Mike Cirba,
As you have been for years, you keep making these laughable claims of complete victory and parting speeches and grand exits, but you never seem to make it out the door. No one is keeping you here. If you think you are the victor than by all means go, and don't let the door hit you on the way out.
Thanks for your response. You made a few good points in there that I hadn't considered. All the same, I think its highly implausible that any earlier routings wouldn't have been noted somehow. A lot would have had to happen to make all those things tie together.
I don't get responses like these. It seems like you are saying,
you make some good points but I am going to ignore them and believe what I want to believe anyway. A lot did happen. Barker routed the course, then CBM, then they couldn't make it fit and swapped for more land, then they bought 117 acres but needed three more. (There are your different courses before NGLA.)
But set that all aside. We know that CBM did not approve the final routing his spring trip, and we know that the board didn't vote to acquire the additional three acres until shortly after. No speculation required. Until then, they didn't have a final layout plan, and it is unreasonable to expect them to have presented anything but to the membership. In fact it doesn't even look like Lesley's committee presented anything to the board before then. Shall we conclude that there really weren't "many different layouts" because none of them were presented to the membership and none of the show up in the minutes?
You are exercising a real double standard here, and it is the same double standard you guys have been working with from the beginning. You just assume everything on one side of the argument and require absolute proof on the other. Were there routings by others but not CBM in the minutes, then you'd have point, but there aren't.
And, as to why Hugh wasn't specifically mentioned in any minutes as the designer, I believe its a result mentioning the committee, which in theory all had responsibility, and more to the point (which I think you mentioned once) that in this era, many folks really didn't think of design as we do now. Specifically, so many mentions seem to think of construction as primary, and design as almost just a necessary aspect of getting your course built.
In other words, while we celebrate all the early guys (mostly CBM) who studied architecture and brought some ideas back, at the time of Merion, only a few understood the signifigance of that as we do now, and we don't know that they were writing the minutes and records, or even all the newspaper articles.
There is little doubt in my mind that the other members of Merion were more interested in getting the course built and open so they could play, rather than some architectural nuance like an Alps hole. (not much changes, eh?) And I don't think its unreasonable to conclude that the lesser concern with architecture is reflected in their minutes and recollections.

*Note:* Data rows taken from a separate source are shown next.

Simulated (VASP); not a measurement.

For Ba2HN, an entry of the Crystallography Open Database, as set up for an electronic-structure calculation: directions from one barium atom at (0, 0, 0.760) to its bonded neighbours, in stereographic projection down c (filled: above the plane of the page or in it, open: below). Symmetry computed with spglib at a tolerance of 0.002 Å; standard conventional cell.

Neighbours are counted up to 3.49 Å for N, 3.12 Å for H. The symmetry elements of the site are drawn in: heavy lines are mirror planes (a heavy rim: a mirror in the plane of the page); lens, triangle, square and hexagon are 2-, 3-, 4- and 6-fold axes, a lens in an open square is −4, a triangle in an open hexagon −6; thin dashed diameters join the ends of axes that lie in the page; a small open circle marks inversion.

Will you do me a favor and read back over this, and then ask yourself the questions you asked me. Because I agree with almost all of what you said, and I believe that they answer all your own questions about why CBM was never specifically singled out as the "designer" or "architect."
It cannot be that all you said above only applies to Merion and Hugh Wilson, but does not apply to CBM. It has to apply to both. If it is reasonable to think that they would have never mentioned Hugh Wilson as having routed and planned the course, then it is at least as reasonable to think they never would have mentioned CBM/HJW as having designed it, for all of the reasons you state above.
But, ironically, they do mention CBM and HJW at every stage of the process. He and Whigham are the only ones actually mentioned by name. They are the only ones credited with approving the course. The plan went to the Board as the plan they had chosen and approved. It was obviously important to Lesley and to the Board that Merion had done everything they could to get CBM's input into the design and approval of the design.
Mike asks, why did CBM have to come back down if he had been designing the course for them at NGLA? The question answers itself! He had to come down because he had designed the course for them at NGLA. There is no other reason he would need him to come down. He had to go over it again on the land and sort out all the loose ends and make sure they had done what he suggested! He was approving it just as would an architect check and approve the field work of his crew.
And you are probably correct about these guys. Except for eventually Wilson, these guys on the committee don't seem to have been deep thinkers about design. Hell if you are going to dismiss H.J. Whigham, then you can't possibly believe this committee, except for may Wilson, had anything to do with the design! Francis tells us he only made one contribution and it had little to do with hole concepts but was rather just making things fit. And frankly he seems a bit confused about how thing came about, doesn't he? [If anything casts doubt on the Francis' statement about the swap, it is his apparent confusion about what else was ongoing. But then he doesn't really seem to have been involved in what else was ongoing, whereas he was involved in the swap, so would likely have a better recollection of that.]
That said, Alan Wilson spends some time on it, more than I would have thought, actually, in his letter. But, by this time, they already had a different mind set for the course, having hosted the AM, etc. and finding out that so many thought so highly of their course. I believe the mindset from 1910 may have changed a bit over time.
No doubt it changed. And the course changed. And Hugh Wilson's role changed. And Merion's, especially Alan Wilson's, relationship with CBM changed. And when Alan Wilson was writing about this, he was writing about what Merion had become, not what it was initially.
And I wish you would specifically answer the rest of my questions.